Weather has refashioned the course of history in manners more dramatic than dizzying movie plots. While a dense fog saved General George Washington to escape a certain defeat against the British at the Battle of Long Island on August 22, 1776, Kublai Khan's designs on invading Japan were thwarted by typhoons in the late thirteenth century.
The failed Russian invasions however trounce all other instances where (cold) weather trammelled invaders' intents.
Russian Winter
The great Himalayas that shield India from the blasts of cold from the north, also confine the moist and warm winds from the Indian Ocean to the sub-continent. The absentee warm air subjects Russia to the influence of the Arctic and Atlantic to the north & west and the Pacific to the east. Russian climate can be termed as continental in general.

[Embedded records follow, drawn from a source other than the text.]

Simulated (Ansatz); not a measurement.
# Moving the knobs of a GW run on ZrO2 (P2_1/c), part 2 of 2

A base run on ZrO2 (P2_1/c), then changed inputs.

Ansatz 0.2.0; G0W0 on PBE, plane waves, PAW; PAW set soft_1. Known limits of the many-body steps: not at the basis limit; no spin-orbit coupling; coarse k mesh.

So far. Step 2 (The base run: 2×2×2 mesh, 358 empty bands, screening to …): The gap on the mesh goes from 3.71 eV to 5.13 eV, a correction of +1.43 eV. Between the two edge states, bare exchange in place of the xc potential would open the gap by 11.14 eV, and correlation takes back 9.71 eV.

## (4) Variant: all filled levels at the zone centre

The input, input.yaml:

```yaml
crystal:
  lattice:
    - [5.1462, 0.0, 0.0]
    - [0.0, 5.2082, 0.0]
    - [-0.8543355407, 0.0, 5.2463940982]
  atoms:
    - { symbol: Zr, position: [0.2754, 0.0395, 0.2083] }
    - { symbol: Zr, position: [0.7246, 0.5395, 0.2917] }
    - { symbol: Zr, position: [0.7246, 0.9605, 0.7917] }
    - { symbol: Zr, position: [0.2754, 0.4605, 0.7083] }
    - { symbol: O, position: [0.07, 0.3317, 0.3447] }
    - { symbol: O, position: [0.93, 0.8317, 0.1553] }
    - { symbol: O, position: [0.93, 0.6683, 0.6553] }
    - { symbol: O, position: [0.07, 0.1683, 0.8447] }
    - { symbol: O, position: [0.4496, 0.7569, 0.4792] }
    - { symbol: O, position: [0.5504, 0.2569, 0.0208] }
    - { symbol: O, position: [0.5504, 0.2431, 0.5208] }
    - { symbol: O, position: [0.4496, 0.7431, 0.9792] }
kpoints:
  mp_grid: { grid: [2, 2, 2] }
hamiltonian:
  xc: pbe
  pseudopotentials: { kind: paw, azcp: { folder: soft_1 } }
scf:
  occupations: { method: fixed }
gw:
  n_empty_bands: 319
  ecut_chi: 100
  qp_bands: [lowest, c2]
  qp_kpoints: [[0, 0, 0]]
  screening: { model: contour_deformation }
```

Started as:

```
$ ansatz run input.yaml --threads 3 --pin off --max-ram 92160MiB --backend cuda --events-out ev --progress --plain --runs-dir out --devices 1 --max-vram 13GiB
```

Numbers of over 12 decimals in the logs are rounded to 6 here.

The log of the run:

The strong direct Arctic impact and the higher latitudes Russia is positioned at, forge very harsh and long winters that are characterized by temperatures - (minus) 40 degree Celsius and lower and heavy snowfall. Notably, the average annual temperature in the country is - (minus) 5.5 degree Celsius.
Napoleon Invades Russia
In 1812, Napoleon Bonaparte built the biggest army that Europe had seen in those times and attacked Russia. The Grande Armée, as it was known, was more than 600,000 men strong. But interestingly they did not prepare to enter deep into Russia, let alone the preparedness for the famed Russian Winter. Napoleon thought they will engage the Russian armies early in their campaign and seal a decisive victory. But to the amazement and upsetting of the invading French (Germans and Poles were also part of the army), Russians adopted a scorched earth policy.
The Russians fled into the abdominous Russian hinterland, burning down villages, towns, food and fodder, seriously threatening the 'live of the land' tactics of the Napoleonic wars. The evasion of a direct confrontation by the Russians elongated the war that Napoleon had not planned for, sucking the French Grande Armée in to the dreaded Russian Winter. The French had come in summer clothing and without winter shoes for their horses. An early onset of winter that year was also devastating.
And then struck Rasputitsa. During the tremulous retreat from Moscow around October where Napoleon did not find any one either to fight or talk peace, the Grand Armée faced another horrible weather factor, Rasputitsa or the semi-annual mud season that is triggered by rain and snow of the autumn and spring. The mud quagmires turned into the killing fields for horses and wagons of the French cavalry and many soldiers died of frost bites and hypothermia. The ill-equipped, starved and disoriented French were easy prey to the now energized, approaching Russians.
It is estimated that of the more than 600,000 men of the Grand Armée that started the campaign, only around 110,000 made out alive. More than 200,000 horses were also lost during the fateful campaign. The proportion of direct and indirect weather inflicted losses were huge. While exposure to cold killed thousands daily, the breakdown of army logistics also led to starvation and even cannibalism.
The Russian campaign not only proved disastrous for Napoleon's reign, it was an important lesson in the need of weather preparedness in modern warfare.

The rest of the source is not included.